Former UN head: North Korea got ‘de facto nuclear state status’ from Trump summits
Former United Nations Secretary-General Ban Ki-moon in an interview said that North Korea “seems to have succeeded in acquiring de facto nuclear state status” after the nation’s leader Kim Jong Un has had three high-profile meetings with President Trump.
Ban, who served as U.N. secretary from 2007 to 2016, told Time magazine that he is “very worried” about ongoing missile tests in North Korea, saying Trump has allowed for the behavior to continue.
“President Trump has been saying that it’s okay that [North Korea] are testing some small range missiles, as it cannot reach the American continent. It’s not only the security and safety of the American continent. It’s the safety, security and threat to the whole of humanity,” Ban said.
Trump and Kim have met three times: in Singapore in June 2018; in Hanoi, Vietnam, in February 2019; and at the demilitarized zone between North and South Korea in June 2019. Trump has touted his relationship with the country as a success in his first term.
The 2018 summit was largely symbolic and lacked a tangible agreement. At the second summit in 2019, the U.S. failed to reach a deal with North Korea to completely give up its nuclear weapons, and North Korean failed to get demands for swift sanctions relief addressed.
Pyongyang has lashed out with a rash of weapons tests in recent months and criticism of Washington’s scrutiny of China, its chief ally and economic booster.
North Korean Foreign Minister Ri Son Gwon said in a statement run by state media Friday that since the summit the hostile relationship between the two countries is “unchanged, but the situation of the Korean peninsula is getting worse.”

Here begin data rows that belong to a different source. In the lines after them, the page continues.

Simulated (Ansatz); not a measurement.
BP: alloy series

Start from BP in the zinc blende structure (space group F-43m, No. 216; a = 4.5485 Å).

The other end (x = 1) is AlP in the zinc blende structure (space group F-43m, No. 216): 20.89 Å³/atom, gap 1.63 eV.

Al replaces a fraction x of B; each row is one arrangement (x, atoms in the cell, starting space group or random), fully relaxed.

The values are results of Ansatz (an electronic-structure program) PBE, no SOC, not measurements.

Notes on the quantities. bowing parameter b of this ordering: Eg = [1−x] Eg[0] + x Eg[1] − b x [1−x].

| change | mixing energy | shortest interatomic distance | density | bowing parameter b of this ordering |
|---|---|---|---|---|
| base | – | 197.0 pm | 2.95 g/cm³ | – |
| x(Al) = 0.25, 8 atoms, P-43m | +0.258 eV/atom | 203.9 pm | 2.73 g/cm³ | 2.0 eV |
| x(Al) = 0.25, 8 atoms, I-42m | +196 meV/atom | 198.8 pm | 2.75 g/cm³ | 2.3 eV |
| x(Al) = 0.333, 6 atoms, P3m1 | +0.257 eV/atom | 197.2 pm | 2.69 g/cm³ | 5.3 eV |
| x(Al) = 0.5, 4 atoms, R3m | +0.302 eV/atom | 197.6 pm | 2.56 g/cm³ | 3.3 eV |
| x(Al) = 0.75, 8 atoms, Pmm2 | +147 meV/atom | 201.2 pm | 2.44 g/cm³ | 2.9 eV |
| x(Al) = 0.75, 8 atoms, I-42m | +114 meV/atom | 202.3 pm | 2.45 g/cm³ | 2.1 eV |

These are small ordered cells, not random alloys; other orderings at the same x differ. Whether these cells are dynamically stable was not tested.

Ban told Time that “embarrassingly, we are seeing some absence of American leadership since the Administration of Donald Trump began … at a time when American leadership is most needed.”
“President Trump has been able to make a good contribution, but at this time, unfortunately, by just granting a one-on-one summit three times, [it] perhaps played to Trump’s ego and penchant for pageantry, and Kim Jong Un seems to have succeeded in acquiring de facto nuclear state status,” Ban told Time.